The Spring 2012 issue of "Classic Trains" has a cover story on the Pennsy turbines. You can get it direct from Kalmbach, but you should also still be able to find it at the local hobby shop.
During the period that the S-2 hauled premium trains, the coaches were usually the 44-passenger small widewindowed Juniatta-built deluxe long distance coaches that rusted out early and were scrapped long before the PC merger. Wonderful riding coaches while they lasted, with huge rest rooms at each end. Also unique to the PRR were the Creek series duplex room cars with staggered windows on one side for single sidways rooms on raised and normal levels. But even during this era, heavyweight headend cars and express box and reefer cars could be found on the head end of anything but the Broadway Limited itself. In the later era, after diesels began coming, the coaches would be the unmodernizedd P-70's, usually no more than two at the end of 15 or so head end cars.

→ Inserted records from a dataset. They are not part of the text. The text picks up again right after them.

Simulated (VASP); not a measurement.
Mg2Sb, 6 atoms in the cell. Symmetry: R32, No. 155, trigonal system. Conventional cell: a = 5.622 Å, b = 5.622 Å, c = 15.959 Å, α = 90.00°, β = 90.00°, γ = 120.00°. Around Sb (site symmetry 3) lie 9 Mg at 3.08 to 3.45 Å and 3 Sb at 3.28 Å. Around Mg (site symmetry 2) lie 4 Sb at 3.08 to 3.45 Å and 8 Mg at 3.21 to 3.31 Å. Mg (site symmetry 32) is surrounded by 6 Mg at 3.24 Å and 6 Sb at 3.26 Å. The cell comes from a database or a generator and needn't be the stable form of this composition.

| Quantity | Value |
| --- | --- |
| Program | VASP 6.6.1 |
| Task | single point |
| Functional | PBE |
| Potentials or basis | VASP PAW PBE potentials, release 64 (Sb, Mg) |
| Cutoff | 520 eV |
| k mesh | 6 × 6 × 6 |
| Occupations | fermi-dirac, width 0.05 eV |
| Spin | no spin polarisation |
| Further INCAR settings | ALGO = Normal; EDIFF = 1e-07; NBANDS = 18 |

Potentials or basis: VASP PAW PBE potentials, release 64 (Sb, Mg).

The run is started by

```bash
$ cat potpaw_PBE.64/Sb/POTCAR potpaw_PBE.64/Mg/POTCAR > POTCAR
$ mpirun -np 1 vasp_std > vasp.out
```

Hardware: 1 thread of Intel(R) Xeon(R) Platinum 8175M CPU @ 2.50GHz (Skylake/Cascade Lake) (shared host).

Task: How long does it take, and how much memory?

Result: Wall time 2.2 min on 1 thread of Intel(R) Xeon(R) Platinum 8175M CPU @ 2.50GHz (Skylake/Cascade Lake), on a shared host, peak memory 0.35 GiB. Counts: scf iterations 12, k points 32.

The S2 was intended to expedite heavy modern passenger trains between Chicago and Crestline, Ohio at speeds at or over 100 mph. Pennsy mamagement hoped it would draw the most prestigious name trains on that route like the Broadway Limited. After the diesels came it could be found hauling mail and express trains for a short time before its retirement. Consequently a string of streamlined equipment would be appropriate or a heavyweight coach train with a lot of headend cars.
The Wikipedia article on the PRR S2 has a reference to a website, which has a photo of the S2 on the Broadway Limited in 1945.
I have an O-gauge model of Pennsylvania's S2 Turbine, and I'm wondering what to use behind it to make it prototypical. What was it used for in it's short-life?